When I saw the first episode of the first season of the reboot, I was hooked. I couldn't believe that there was really a show that went all in with that zany, campy, sci-fi vibe. There's something about the britishness that makes it work.
A time traveling alien with a Northern accent investigates killer mall mannequins, one of which possesses a trash bin that then eats the costar's boyfriend and transforms him into a plastic golem. They get to the heart of the infestation, and the Doctor readies his weapon -- "anti-plastic," of course -- but desires not to use it as he struggles to talk intergalactic law with the malignant plastic blob. Then he runs off with the girl for adventures in future episodes.
Many of the flavor-of-the-week sci-fi concepts were quite good, and some were not. But anthropomorphic cat nuns! A giant head! Evil buckets with eye stalks! Killer statues that can only move when you're not looking!
Maybe it was some inner child aging out of me, but I feel like the show's writing took a nose dive about halfway through Peter Capaldi's Doctor.
Eccleston had the best dynamic range of any of the actors that played the Doctor. He could do funny, sad, angry, dorky, brooding, mean, lovable... everything. I wish we could have gotten another season or two out of him.
I watched some of it at the time and thought it was cool, but never paid much attention. When I checked in again around the Matt Smith era it seemed to have become, um, unwatchably twee[0]. Was that on purpose or are the people who work on it just permanently like that?
[0] if you need an American English translation, maybe "theater kid energy".
> if you need an American English translation, maybe "theater kid energy".
It wouldn't have occurred to me to call twee a foreign word. However, my feeling of its meaning was... very close to the gloss given on wiktionary (and marked "UK"):
>> Overly quaint, dainty, cute or nice.
The unambiguously American Merriam-Webster agrees:
>> affectedly or excessively dainty, delicate, cute, or quaint
"Characteristic of theater kids" conveys something different to me. Do you disagree with the dictionary gloss, or do you think it's a good description of how people might describe a performance by theater kids?
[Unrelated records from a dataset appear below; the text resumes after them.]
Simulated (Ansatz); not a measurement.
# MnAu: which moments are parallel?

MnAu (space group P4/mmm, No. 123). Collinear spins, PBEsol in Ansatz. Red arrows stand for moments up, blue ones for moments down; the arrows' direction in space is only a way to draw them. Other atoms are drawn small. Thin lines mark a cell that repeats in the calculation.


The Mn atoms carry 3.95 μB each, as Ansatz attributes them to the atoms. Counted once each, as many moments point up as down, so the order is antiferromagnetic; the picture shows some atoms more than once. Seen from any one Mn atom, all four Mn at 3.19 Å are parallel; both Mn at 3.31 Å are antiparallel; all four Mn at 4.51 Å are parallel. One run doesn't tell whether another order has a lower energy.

I think that definition is missing something, yes. Modern(?) British twee is less "dainty" and more "manic and campy". Which is not to disparage Monty Python, who were good at it, but everyone descended from them can't really pull it off.
IIRC the show runner changed at the same time that Matt Smith became the new doctor. The tone change is pretty noticeable pretty much right at the start of Season 5 in my opinion, even as someone who enjoyed pretty much all of it before and after (although I haven't kept up with it the past few years mostly due to my TV watching habits having changed due to different life circumstances).
New face, new showrunner and better budged worked pretty well and maybe even better than during Tennant's time. They hit a good spot with 11th and Amy - social media were thriving and I've seen characters all around in fan works, memes and discussions.